In unhealthy families, I think the separation is not made and boundaries are ignored. It’s as if family members believe the core family remains the parents/siblings instead of the spouse/children. It’s like they have never grown out of their childhood roles, they never established their separate selves. They think they have a right to make decisions for their adult siblings, they get mad if things aren’t done their way, and so on. Sometimes I want to shout, “GROW UP!”
There are also Meddlers in many churches. The “authority” that must be obeyed is the leadership, and questioning is not allowed. Some Christians think they can decide whether or not someone can divorce abusive spouses. Sometimes leaders “meddle” with the truth in order to get people to do what they want. In past years, we had friends who were leaders in the church. They thought they were wiser than others and they told me multiple times that they believed that most people can’t handle the truth so they must “handle” it for them, meaning they manipulated truth. Another “Christian leader” who speaks at many conferences told me that she would have no problem massively deceiving people if it would accomplish a “good” thing, meaning “good” as she defined it. Lies, deception, and manipulation horrify me. Nowhere in the Bible does it say that it’s ok to manipulate/twist the truth. In fact, it says, “You shall know the truth and the truth will set you free.”

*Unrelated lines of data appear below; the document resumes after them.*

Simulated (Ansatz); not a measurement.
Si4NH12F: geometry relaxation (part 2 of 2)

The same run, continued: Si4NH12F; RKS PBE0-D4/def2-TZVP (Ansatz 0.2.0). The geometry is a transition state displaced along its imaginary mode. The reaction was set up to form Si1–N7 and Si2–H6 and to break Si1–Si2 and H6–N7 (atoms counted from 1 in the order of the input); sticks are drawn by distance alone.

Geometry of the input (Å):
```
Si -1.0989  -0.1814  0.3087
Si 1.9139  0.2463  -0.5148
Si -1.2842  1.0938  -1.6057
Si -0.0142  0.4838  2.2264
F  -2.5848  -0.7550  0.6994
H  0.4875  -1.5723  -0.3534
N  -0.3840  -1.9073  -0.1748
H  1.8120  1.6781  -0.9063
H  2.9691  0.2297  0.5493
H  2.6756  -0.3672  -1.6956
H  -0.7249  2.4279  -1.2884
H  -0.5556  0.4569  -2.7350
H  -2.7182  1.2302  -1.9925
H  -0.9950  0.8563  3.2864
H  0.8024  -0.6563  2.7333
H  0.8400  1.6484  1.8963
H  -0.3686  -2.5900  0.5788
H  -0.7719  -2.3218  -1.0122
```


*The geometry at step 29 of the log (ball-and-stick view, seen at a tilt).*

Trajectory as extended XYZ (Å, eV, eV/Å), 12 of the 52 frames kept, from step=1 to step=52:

Meddlers can also exist in friendships, among neighbors, within hobby groups, at workplaces–any group.
I believe an adult is not a child and shouldn’t be treated like one. Each adult has the right to make decisions for himself and his own household, whether or not anyone approves. (Or herself. I’m just using “him” because it’s easier and less clunky, but I mean both.) People should be given honest information (not manipulated, twisted, or deceitful) so they can make their own informed decisions. Yes, sometimes a person might make a foolish decision, but he can learn as much through failures as through successes. An adult has the right to decide where he lives, what he names his child, how he raises his children, who he likes/dislikes, who he has contact with–or not–how he spends his time, how he spends his money, what car he buys, what his political views are, what events he attends, or even whether or not he gets a divorce. He gets to choose whether to accept advice or not. These decisions are HIS business, and his spouse’s. Not anyone else’s.
Meddlers upset me because they try to take away others’ freedom, their free will. The only group of people who do not have the freedom to voice differences of opinion or choice, who are punished if they don’t submit, are slaves. So essentially, meddlers try to create a master/slave relationship with themselves as the masters.
It is for freedom that Christ has set us free. Stand firm, then, and do not let yourselves be burdened again by a yoke of slavery. (Galatians 5:1)
I think Meddlers are abusive because they don’t respect others’ freedom or boundaries. Abusive people have a way of making their victims feel they are being selfish, unloving, unforgiving, etc. if they don’t do what they want. A victim begins to feel battered, weary, destroyed. But at some point or another, I think a victim has to choose to either fight for his freedom or lose it. It’s his choice. No one can choose freedom for him and no one can fight the battles to win it. Yes, it’s difficult. Yes, it’s painful. Yes, it requires courage to stand up to people. But I think freedom is worth fighting for.